Seeing this made me so happy.
So, after I copy all of these small, but still important, items over to my Mac OS X desktop (successfully), I next decide on copying over my 25 GB Movies folder. My rationale behind going after this folder, was that
-
a) it’s smaller than my music folder and
b) I was listening to my music at the time of the fall, so the music folder has the greatest possibility of read errors.
After some time, all my movies on this USB drive are saved to my Mac OS X desktop. So far, so good.
As I stated above, I was listening to music when my drive hit the ground, so my thinking at this point was if I was going to experience read errors it would occur somewhere in my music folder. I figured the head would’ve scratched the sector it was in at the time, the music folder. Not sure how accurate this is technically, since the drive most likely scattered data around all over the drive.
In either case, before I started I was going to have to delete something to come up with space for this 50GB of music. My internal hard drive would be able to hold all this music, except 30GB of it was assigned to a Windows XP install. I also had another external hard drive, with about 470 GB free, but no matter what I tried I wasn’t able to move items from the WD Passport in Ubuntu onto these external drives. So I did what any rationale person would do and deleted Windows XP (it did feel good, I wasn’t using it now that my Stats II class, which needed Excel 2007 due to a third party plug-in we used, was over and since I hadn’t played on games for a little while). I then started copying my music fold to Mac OS X and went to watch some TV.
I checked back an hour later and saw the transfer was complete and anxiously went to the music folder to see if I had indeed saved all 50GB. Alas, to my extreme disappointment, only 5GB had copied over. There was a message in Ubuntu about having trouble accessing some of the files and I figured there must be errors on the Passport and the other 45GB of my music are lost to those damaged sectors and platters.
I mourned for a little bit, but then decided to try a few more things. So, I ejected the WD Passport, booted down Ubuntu and quit VMware Fusion. I then unplugged the WD Passport, waited a few seconds and plugged it back into my Macbook Pro. Even though it didn’t work once, I tried seeing if Apple’s Disk Utility would at least show the drive. And guess what, my persistence paid off:
So, now, Mac OS X finds my dying WD Passport drive, but it appears grayed out in the Disk Utility side-panel, which can only mean trouble in my mind. Seeing as how I have an option to mount the drive, or more accurately the partition within the drive, I believe that is what it being grayed out means. So, I click the mount drive button…and wait…and wait. I decide to leave my computer alone for a little while to see if it just needs time to mount the failing drive. I come back about a half hour later and see nothing has changed [I also tried mounting the drive through Terminal, but got a “unknown special file or file system” error]. So, knowing it most likely won’t be able to help a FAT 32 formatted drive, I click the Repair button and hope Mac OS X is able to bring this drive back to life.
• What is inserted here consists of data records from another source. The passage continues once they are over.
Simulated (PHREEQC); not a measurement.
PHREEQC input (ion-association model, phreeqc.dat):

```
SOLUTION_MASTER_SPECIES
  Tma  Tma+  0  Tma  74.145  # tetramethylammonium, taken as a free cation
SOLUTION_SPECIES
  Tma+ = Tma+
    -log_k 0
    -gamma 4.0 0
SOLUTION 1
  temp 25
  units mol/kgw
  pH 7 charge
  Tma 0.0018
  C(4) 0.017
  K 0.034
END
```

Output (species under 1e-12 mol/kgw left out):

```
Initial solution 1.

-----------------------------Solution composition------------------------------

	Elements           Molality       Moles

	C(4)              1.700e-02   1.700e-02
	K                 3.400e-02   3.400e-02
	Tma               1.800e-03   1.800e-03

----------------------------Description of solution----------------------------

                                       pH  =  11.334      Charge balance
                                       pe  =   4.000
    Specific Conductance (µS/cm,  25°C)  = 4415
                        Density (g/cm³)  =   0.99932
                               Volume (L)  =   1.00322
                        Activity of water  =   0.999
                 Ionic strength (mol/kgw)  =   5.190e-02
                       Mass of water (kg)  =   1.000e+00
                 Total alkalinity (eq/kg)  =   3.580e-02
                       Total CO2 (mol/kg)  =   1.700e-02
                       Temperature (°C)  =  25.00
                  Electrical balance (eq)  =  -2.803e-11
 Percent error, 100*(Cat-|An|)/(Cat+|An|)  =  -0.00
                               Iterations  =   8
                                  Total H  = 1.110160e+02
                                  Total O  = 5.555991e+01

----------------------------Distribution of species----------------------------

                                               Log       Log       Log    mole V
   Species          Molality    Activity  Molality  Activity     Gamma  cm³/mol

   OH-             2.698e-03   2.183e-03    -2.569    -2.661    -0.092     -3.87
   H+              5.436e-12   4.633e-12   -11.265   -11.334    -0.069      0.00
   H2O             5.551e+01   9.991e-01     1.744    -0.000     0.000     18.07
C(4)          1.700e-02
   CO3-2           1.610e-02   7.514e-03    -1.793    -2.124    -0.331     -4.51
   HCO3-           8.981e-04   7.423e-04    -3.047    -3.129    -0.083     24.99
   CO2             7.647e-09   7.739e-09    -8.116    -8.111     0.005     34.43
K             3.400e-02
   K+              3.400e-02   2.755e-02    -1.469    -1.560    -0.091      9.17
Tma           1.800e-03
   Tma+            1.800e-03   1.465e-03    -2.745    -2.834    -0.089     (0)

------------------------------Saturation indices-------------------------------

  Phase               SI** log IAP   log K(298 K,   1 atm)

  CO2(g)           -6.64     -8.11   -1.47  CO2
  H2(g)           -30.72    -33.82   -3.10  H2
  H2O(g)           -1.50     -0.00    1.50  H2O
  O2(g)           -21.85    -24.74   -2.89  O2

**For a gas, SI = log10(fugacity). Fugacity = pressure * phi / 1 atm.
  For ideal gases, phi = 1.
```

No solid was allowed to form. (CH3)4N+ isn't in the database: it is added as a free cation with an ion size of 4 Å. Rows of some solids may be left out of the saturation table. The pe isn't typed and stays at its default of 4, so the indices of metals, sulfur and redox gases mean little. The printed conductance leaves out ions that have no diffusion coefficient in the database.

As you can see, it just didn’t work out that way. Still, hope remained and after a few Google searches, I came across this article about dd, a Unix program that copies hard drives bit by bit into a mountable image. So, I switch over to my Terminal session. Run the command “diskutil list” to find the Unix path to my WD Passport and set up the program to copy my WD Passport drive to an image on my internal drive, with the parameters “conv=noerror, sync”, as the dd program was failing with these parameters as it was attempting to copy bad sectors on the drive. I could still see that dd was kicking out errors but it was running. So I went to sleep and let dd run over night.
When I woke up the next morning, I saw that dd was still running. I knew it would take a long time to make a 120GB image but this was taking really long, I thought. Right then, I realized my mistake; my internal hard drive was 120GB maximum capacity! The dd program wouldn’t be able to make a 120 GB image on a drive that doesn’t have 120 GB free space. Ouch, all that time for naught.
So, after fooling around with the address, I still couldn’t get dd to copy to my 500 GB external Fantom drive. I knew I could get it to work, but I felt I didn’t have enough time to keep trying to get dd to work properly AND even if I did, I only needed the 50 GB of music as I already copied everything. Setting aside dd for now as a last ditch effort, I had two more options to try.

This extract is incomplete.